The Mudcat Café TM
Thread #144489   Message #3341154
Posted By: JohnInKansas
21-Apr-12 - 01:00 AM
Thread Name: Tech: what does  mean?
Subject: RE: Tech: what does  mean?
In the earliest days of computers, there was some debate about whether the Most Significant Bit should be sent first, with successive "less significant bits" following until the byte was completed, or whether the Least Significant Bit should come first with increasingly significant bits following.

Most of the chip manufacturers followed one side, but a few others, notably Motorola, went the other way.

Apple was one of the computer builders who went with Motorola for their processors, and hence were - for a decade or two - mostly incompatible with computers (in the real world) that used the opposite system.
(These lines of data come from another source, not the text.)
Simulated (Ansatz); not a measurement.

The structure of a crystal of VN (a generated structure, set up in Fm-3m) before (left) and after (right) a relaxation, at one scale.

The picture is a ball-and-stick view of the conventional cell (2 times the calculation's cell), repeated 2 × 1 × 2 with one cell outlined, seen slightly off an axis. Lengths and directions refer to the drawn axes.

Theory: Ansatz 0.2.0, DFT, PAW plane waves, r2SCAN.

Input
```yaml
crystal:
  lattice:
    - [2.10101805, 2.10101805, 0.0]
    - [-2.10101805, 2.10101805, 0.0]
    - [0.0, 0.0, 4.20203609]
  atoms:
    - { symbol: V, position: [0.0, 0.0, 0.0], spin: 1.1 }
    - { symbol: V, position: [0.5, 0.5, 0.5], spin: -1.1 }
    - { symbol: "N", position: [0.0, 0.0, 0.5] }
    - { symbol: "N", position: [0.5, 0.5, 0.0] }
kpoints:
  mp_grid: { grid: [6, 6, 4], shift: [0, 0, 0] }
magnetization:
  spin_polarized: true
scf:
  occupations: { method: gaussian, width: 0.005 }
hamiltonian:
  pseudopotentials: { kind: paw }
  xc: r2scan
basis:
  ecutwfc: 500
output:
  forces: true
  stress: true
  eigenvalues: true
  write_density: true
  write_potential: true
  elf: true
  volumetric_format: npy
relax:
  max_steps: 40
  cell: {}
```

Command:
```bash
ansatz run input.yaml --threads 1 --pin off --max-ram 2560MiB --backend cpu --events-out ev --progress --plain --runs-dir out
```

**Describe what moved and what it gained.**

The computer must load a complete byte into the processor (or at least into the memory that feeds the processor) before anything can be done with the byte, but of course once it's read the (then eight bits) byte, if it reads them "backward" it gets a different result than if it reads them in the oppositely backwards order.

It's a fairly simple process to "flop" each byte (swap end for end) if you know which direction it's supposed to go, but it took quite a while before the ability was incorporated into a majority of computers.

The HTML standard(s) include bit order markers that can be used to tell computers that attempt to read pages how to interpret the bit-stream correctly. The markers are more frequently now, I believe, included in the CSS (style sheet) that the computer should see before it even starts to "translate" a page into a display form, but there are occasional omissions in what gets on the web, or sometimes all the "details" don't get loaded properly. It should be possible for the computer to determine which bit order is being used without reading a bit order marker but that process seems to be less than perfect.

The bit order markers are supposed to be "unprintable" so that they're not displayed in the web page, and the character string indicated is actually the "invisible marker read backward" by a computer that starts posting the page before it recognizes that it is a bit order marker and that it's reading the bits backward.

As long as the correct bit order is determined before the html interpreter gets far past the marker, no information is lost, since what it printed backward was supposed to be invisible anyway.

So don't worry 'bout it.

All this might have been avoided if Motorola (and a very few others) hadn't insisted on mounting their processors upside down, or if Macs had been popular enough so that we'd all have ended up upside down like they were. [t.i.c.]